# heavytailed

## September 17, 2012

### Algorithmic Luckiness and LOO Stability

Filed under: Uncategorized — heavytailed @ 1:14 pm

I finally had a chance to read the Herbrich/Williamson paper on Algorithmic Luckiness, what with work picking up, a newfound penchant for not being a lazy/sedentary person (read: actually getting exercise), and studying for the GRE (my vocabulary is surprisingly deficient, given the amount that I read…at least I think so). The paper is a decade old now, which means that probably the key insights have already been extracted from it.

The reason it’s interesting, at least for me, has to do with the general concept of exploiting problem structure, and in particular correlations between an instance (e.g. a triplet $(\mathcal{X}\times\mathcal{Y},P,z)$ of a classification space, probability distribution, and sample) and the learning algorithm (or class of algorithms) $\mathcal{A}$. Techniques of this type, that characterize instance spaces and algorithms \textit{jointly}, will be those likely to resolve questions like $\mathrm{P}=\mathrm{NP}$, but that’s really a different topic.

The key inequality of Algorithmic Luckiness relates the set of possible *loss-labelings* of an instance space to the number of “unlucky” permutations of a sample drawn from that space. A *loss-labeling* (which is my own term for a definition in the paper) represents, for an input-label space $\mathcal{X} \times \mathcal{Y}$, the number of possible assignments of $(x,y,\ell(h(x),y))$ induced by hypothesis space $\mathcal{H}$ and loss function $\ell : \mathcal{Y}\rightarrow\mathbb{R}^+$. This is similar to the VC-dimension in that it reduces to the VC-dimension for 0-1 loss (i.e. the number of dichotomous assignments under the hypothesis class).

The fundamental idea of algorithmic luckiness is that doubling your sample $z$ to $z'$ shouldn’t give access to hypotheses that significantly differ on average for points in $z'$. Given a luckiness function $L$, the main inequality relates the following classes/sets:

$\mathcal{L}_\ell(\mathcal{H}_\mathcal{A}(L,z)|_z)$ – the set of loss labelings on the sample $z$ over $\mathcal{A}$-learnable lucky hypotheses.
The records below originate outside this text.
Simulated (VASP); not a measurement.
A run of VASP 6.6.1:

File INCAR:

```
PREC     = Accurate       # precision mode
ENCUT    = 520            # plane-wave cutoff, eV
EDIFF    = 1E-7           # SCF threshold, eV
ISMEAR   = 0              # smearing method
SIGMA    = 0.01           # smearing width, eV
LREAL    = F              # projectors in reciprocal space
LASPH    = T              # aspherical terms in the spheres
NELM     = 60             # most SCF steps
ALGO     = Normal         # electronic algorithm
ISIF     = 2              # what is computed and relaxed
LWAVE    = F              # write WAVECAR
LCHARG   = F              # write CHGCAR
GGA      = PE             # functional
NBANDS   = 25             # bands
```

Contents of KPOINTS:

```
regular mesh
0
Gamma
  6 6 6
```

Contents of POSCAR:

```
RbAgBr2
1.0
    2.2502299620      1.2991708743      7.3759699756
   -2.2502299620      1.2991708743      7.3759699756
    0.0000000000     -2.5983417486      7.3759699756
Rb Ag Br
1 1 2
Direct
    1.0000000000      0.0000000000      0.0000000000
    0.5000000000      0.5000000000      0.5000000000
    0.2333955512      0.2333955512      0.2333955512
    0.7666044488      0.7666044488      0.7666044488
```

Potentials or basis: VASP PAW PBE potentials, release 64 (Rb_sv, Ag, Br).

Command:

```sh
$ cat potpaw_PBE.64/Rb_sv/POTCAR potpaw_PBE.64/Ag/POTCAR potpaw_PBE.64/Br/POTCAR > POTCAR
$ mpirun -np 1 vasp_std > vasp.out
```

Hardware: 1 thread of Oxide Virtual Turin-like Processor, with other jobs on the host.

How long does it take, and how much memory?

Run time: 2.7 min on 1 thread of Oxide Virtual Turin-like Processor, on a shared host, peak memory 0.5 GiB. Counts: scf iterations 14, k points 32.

$\mathcal{L}_\ell(\mathcal{H}_\mathcal{A}(L,z))$ – the set of loss labelings on $\mathcal{X}\times\mathcal{Y}$ over $\mathcal{A}$-learnable hypotheses.

$\mathcal{H}_\mathcal{A}(L,z)$ – the set of $\mathcal{A}$-learnable lucky hypotheses.

$\mathcal{I}_\mathcal{A}(L,z)$ – the set of permutations $\pi(z)$ of $z$ such that $\mathcal{A}[\pi(z)[1:\frac{m}{2}]]$ is luckier than $\mathcal{A}[z[1:\frac{m}{2}]]$.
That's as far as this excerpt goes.